On My Radar: Safeguarding the EC’s Independence
My former neighbour, a retired civil servant, struggled to make ends meet for several years. Things were VERY tight for him on the financial side. But as soon as the NDC won power in 2009, he landed a job in government. He immediately bought two 4 X 4 vehicles and renovated his house. The last time I saw him, he was driving a luxurious BMW car. (I could not believe my eyes)
Extrapolating from the above, we can say that there are thousands of struggling NPP supporters whose lives will be transformed for the better if the party wins the 2016 election.

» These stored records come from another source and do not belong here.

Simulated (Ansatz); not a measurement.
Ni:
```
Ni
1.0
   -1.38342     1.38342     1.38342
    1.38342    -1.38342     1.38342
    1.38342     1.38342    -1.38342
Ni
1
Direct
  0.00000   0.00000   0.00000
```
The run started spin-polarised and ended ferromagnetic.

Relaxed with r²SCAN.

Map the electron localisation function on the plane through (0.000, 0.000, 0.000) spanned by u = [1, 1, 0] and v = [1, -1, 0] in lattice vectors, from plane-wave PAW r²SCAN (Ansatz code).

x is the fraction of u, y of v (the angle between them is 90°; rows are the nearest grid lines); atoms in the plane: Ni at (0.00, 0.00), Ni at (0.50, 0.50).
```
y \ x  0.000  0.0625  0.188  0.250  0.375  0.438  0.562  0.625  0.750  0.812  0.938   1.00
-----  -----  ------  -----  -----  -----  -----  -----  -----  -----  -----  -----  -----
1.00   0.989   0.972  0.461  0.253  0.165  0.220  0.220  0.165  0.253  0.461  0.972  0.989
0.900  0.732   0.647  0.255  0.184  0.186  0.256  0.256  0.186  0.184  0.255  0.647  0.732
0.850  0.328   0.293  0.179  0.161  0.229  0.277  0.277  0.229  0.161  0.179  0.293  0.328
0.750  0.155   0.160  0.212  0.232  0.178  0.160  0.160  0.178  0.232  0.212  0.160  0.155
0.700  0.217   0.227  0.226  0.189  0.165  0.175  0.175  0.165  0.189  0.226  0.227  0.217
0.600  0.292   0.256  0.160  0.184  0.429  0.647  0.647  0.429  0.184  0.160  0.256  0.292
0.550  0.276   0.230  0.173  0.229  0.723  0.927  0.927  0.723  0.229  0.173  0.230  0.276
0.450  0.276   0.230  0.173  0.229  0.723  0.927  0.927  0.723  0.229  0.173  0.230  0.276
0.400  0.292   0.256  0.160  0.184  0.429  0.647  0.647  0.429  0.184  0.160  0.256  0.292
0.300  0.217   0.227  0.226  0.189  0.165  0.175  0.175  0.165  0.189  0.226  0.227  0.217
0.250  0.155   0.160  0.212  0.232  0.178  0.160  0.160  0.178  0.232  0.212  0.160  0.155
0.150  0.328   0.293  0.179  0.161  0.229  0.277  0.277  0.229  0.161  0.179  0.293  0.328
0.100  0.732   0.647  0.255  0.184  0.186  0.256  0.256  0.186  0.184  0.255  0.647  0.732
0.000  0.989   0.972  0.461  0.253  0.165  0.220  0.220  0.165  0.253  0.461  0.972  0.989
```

Many of them feel that their destiny is tied to the success or failure of the party in 2016. And that’s why they are desperate to help put in place measures, such as securing a new voters register, that they think will help them win. Having spent eight years in opposition, things are beginning to become too tight financially and many party supporters are becoming aggressive and impatient. A hungry man is an angry man, they say. And this is very understandable. After all, Ghana is for all of us and we are all entitled to a share of the national cake.
NDC supporters are also desperate to retain power because they want to continue living the good life they are enjoying now. They are perhaps even more desperate because once you’ve tasted good living, you won’t want to go back to hustling. And that’s why, for instance, they want the old register, which they think will give them a political advantage, to be retained.
Be that as it may, it is imperative, Irrespective of the goals of both parties, that they give the Electoral Commission a free hand to conduct the election in a way that will be acceptable to all Ghanaians. Neither side must attempt to stampede the EC into pandering to a particular viewpoint.
There is no evidence whatsoever at this time to suggest that the EC is bent on sabotaging one side in the election, so we all have a responsibility to support the commission and stop insulting its officials.
Whether we like it or not, the EC has done enough to prove that it can be relied on to conduct a free and fair election.
If the EC was as dishonest or corrupt as has been portrayed by politicians and their supporters over the years, two opposition parties, the NPP and the NDC, would not have won the presidential elections of 2000 and 2008 respectively. Needless to say, our politicians – both in NDC and NPP – only find out that the EC is biased and corrupt when they lose elections.
Admittedly, the EC is not infallible nor is it a repository of all knowledge. It makes mistakes because it’s a human institution, and not a machine. But the good thing about the commission is that, over the years, it has proved willing to learn from its mistakes and institute reforms where necessary. The introduction of the biometric process ahead of the 2012 election is an undeniable demonstration of the EC’s commitment to reform.
That’s why I’m confident and optimistic that the EC will deal decisively with concerns that have been raised regarding the current voters register. Whether it’s a ‘new register’ or a ‘cleaned register’, I’m sure the EC will present us with something that will be acceptable to all parties and facilitate free and fair election.
And whenever the commission takes the decision, we should be waiting to support it.